Unconventional St. Louis money manager invests only in mining companies


By Greg Edwards
St. Louis Business Journal
Friday, February 2, 2007


Money manager Wistar Holt, who invests exclusively in companies that mine gold, shakes his head when he talks about his lonely outpost in the St. Louis investment community.

"Gold has been the top-performing sector five of the last six years, yet I don't know anyone else in St. Louis who is even recommending it," he said. "Could you imagine the commotion Wall Street would make if any other sector -- particularly the tech sector -- had that same performance?"

Holt, founder and portfolio manager at Holt & Shapard Capital Management in the Central West End, has been putting his clients in gold stocks since January 2001. He has about 275 clients with $73 million in assets under management.

"Too few people follow gold, too few people recommend it, and too few people own it," he said.

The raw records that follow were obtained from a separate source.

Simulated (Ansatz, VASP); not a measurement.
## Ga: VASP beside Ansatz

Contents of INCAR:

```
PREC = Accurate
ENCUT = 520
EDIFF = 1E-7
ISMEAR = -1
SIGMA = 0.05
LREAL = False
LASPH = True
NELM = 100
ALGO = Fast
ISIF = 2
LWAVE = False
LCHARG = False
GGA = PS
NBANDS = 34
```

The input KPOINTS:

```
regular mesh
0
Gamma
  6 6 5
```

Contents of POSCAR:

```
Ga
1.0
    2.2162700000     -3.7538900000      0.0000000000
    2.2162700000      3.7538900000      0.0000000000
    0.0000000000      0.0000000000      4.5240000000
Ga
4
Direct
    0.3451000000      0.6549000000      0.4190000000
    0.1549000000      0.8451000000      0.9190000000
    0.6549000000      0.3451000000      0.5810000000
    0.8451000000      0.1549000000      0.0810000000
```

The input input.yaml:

"A lot of people have some gold or inflation protector in their portfolios for the mere fact of diversification," said Jim Moore, a broker at Smith Barney in Clayton. "But Holt probably is the only money manager in St. Louis, and one of the few in the country, who invests only in gold. He's willing to bet it all on one asset class."

A bear and deep-value investor, even during his 21 years with Wall Street firms, Holt, 52, exited traditional investments at the end of 2000 because he feared declines in the market, the dollar and the economy.

"In 1999 and early 2000, when valuations in the market rose to ridiculous levels -- the Nasdaq index was trading at 400 times earnings, 10 times the historical average -- I felt the market was very vulnerable," he said. "I looked for the one asset class that would hedge or protect against a declining market, dollar and economy. The one thing I came up with was gold."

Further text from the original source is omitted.